Most Americans think that a “White Russian” is a drink made with vodka and a coffee and crème liqueur. It’s also a traditional and archaic term for the people of what’s now called Belarus, a nation that is in the headlines today because of the unusual way its government arrested a journalist critical of its authoritarian ruler.
On Sunday, that nation – nestled between Poland and Russia – deployed a fighter jet to compel a passenger jetliner to land. The Ryanair flight was forced down when it was en route from Greece to Lithuania. The purpose of the mid-air “traffic stop” was to take into custody Raman Pratasevich, a writer who has been critical of President Alexander Lukashenko, chief of state since 2004.

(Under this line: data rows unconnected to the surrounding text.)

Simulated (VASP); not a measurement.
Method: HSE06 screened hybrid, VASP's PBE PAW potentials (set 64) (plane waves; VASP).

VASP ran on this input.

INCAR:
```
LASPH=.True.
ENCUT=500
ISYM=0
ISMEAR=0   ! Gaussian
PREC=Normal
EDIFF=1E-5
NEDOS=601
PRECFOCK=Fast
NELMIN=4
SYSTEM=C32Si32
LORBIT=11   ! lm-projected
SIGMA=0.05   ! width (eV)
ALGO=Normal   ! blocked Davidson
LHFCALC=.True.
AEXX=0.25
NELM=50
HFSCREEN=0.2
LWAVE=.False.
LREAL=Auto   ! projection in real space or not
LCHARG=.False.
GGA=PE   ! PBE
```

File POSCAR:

“We won’t tolerate that one can try to play Russian roulette with the lives of innocent civilians,” said Charles Michel, chief of the European Union Council. According to the Associated Press, the EU is urging all EU-based airlines to skip flying over Belarus and deny access to their airports to flights by planes from Belarus.
“White Russia,” also known as Byelorussia, was part of the Soviet Union. When that Communist empire dissolved in 1991, Belarus became independent but still maintains close ties with what’s now the Russian Federation.
Lukashenko, who came to power in a disputed election in 2004, is an ally of Russian President Vladimir Putin.